Finally some candid information from Gameservers. I wanted to pass this info along to those that might still be interested in the status of this.
These are quotes from Gameservers Zachary Williams ([gs] leviathan) on the Black Ops server stability problem.
- Quote:
-
Hello,
To reply to your question, here is what the problem is, the triggers (as we know them to date) and the work that has been done.
1: The Problem:
The core issue is in the physics engine of the game. The crash happens during some physics calculation. We have confirmed that the crash comes from within the game binary, and it is very consistent as to the specific module that it is hitting (phsyics).
2: The Trigger This issue seems to require multiple things to happen to trigger. One of the triggers, is RCON use. We know this because of the GameTracker scanning issue that happened. We increased scanning frequency, and crashes went through the roof. Se stopped that quickly, and now use a much more passive method of acquiring data (similar to that of what the server browser uses). Some other third party companies have tried to scan us regularly, and those have been blocked, to ensure as much stability as possible. This is also why we have made the suggestion to limit RCON use, as it may affect stability.

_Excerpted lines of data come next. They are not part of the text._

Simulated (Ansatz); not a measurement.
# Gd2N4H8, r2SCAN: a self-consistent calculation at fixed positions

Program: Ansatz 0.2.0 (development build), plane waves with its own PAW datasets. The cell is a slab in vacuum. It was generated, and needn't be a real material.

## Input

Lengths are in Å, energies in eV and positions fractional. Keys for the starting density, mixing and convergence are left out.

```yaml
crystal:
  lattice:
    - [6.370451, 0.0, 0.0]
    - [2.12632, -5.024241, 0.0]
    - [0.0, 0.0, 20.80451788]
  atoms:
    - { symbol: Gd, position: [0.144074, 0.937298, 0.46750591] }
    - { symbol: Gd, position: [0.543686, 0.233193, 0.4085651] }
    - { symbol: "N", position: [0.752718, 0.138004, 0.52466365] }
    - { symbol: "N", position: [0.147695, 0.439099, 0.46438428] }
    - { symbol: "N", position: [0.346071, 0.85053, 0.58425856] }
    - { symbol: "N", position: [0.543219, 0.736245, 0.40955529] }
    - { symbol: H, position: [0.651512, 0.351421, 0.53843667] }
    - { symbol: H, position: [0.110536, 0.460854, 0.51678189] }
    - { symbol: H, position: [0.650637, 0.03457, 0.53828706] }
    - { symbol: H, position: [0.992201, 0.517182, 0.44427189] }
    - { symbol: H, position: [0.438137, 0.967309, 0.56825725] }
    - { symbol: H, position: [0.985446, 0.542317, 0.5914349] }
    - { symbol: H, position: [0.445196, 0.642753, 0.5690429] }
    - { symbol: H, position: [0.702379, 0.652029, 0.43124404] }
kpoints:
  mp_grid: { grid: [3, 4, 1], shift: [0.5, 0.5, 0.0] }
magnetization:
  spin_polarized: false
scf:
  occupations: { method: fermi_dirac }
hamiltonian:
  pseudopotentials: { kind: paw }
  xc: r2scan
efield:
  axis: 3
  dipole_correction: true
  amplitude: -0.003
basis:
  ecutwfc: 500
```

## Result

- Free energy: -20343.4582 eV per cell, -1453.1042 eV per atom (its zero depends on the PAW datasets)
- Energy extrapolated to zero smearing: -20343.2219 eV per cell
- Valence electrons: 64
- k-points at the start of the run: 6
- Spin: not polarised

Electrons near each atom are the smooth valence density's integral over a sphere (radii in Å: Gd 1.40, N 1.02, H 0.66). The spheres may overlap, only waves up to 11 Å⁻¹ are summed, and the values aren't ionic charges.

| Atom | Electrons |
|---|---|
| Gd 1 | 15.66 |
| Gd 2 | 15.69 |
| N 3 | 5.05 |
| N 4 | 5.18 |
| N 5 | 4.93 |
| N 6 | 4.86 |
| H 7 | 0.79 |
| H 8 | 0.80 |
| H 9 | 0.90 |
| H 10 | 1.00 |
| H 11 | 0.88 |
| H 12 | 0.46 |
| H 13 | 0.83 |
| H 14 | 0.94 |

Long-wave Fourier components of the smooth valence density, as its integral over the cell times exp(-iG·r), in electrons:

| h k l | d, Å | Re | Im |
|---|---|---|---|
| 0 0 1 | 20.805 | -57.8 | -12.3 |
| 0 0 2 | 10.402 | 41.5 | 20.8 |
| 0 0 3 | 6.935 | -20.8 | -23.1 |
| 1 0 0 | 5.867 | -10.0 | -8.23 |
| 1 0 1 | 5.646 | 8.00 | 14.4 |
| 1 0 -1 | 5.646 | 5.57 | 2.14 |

3: What has been done so far? Every crash, on every server we have is logged. Analyzed, and recorded in a database. Treyarch has direct access to this information to assist them in finding and repairing the problem. This bug is elusive, and nearly impossible to replicate on demand (we have tried, a lot to force a server to crash, but have not been successful). This is important, because, if we can't replicate it on demand, 'testing' of new code becomes virtually impossible. New code requires client updates, as well as server updates, so the only way to know for sure, is to release the patch with the fixes that have been made.
This is not to say treyarch has not tried to verify the fixes! They have test servers up, the populate them, they keep them running for days while troubleshooting. But, as we can't replicate crashes on demand, their tests can show no problems, but when it gets out into the real world... then we see the results.
So, that's the real deal. The short of it is that we at least know where the crash is happening, we know its triggers, and have created a complete crash database and tracking system to assist in finding the solution. Treyarch is working continuously to try to repair this (and other issues in the game). For example, there was a crash exploit that could have allowed anyone to crash a server on demand (different thing than the crash bug). That was fixed in the latest release before it got into the wild, which is a very, very good thing.
If you have other questions, I will monitor this thread to try to answer them. Just note, that I do not speak directly to Treyarch developers, so I can primarily only answer questions that would be related to Gameservers.
- Quote:
-
On demand replication is really critical to bug solving. When I say can't replicate, I mean, we throw GT requests at a box, repeatedly, for an hour or more, and can't get it to crash.
Trying to solve a problem requires more instant ****. We know we can have it crash here or there, but if we can duplicate the exact conditions and 'make' it crash, now there is a way to really narrow in on the exact piece of code that is the culprit.
- Quote:
-
To address some speculation.
1: Rcon tool has shown to cause an 'increase' in crashes. Please don't mistake 'not using the tool' to 'no crashes'. Rcon use, in general, be it tool or scans is a trigger. We know this, we have verified this.
2: We have tried spamming rcon packets. We have spent a lot of time trying to replicate this. We know full servers have a higher probability of crashing. We have taken the servers that crash most often (by our crash log database), and spammed them to no end. We have not been able to make them crash on demand.
What this means, most likely, is that rcon is not the sole cause. This means that something, within the game must be present in a specific state before the crash happens. It probably ALSO means that it requires both game state 'and' some rcon command.
3: We are not saying you have to come to terms, and that it will never be fixed. That is very unlikely. What 'is' likely, is that it will take longer to fix.
I have done my absolute best to be as candid as possible. I'm not saying anyone should be happy with the information I've provided. We're not happy. However, we know that we are doing everything we can do. We're still working on reproducing the crash on demand. We are working on behalf of every server renter here to help get this solved.
Thank you for taking the time to read this.
Zachary Williams Gameservers.com
- Quote:
-
There are no other ways we are aware of to lower the rate of crashes, other that keeping rcon use to a minimum. Unfortunately, that is all that can be done currently.
|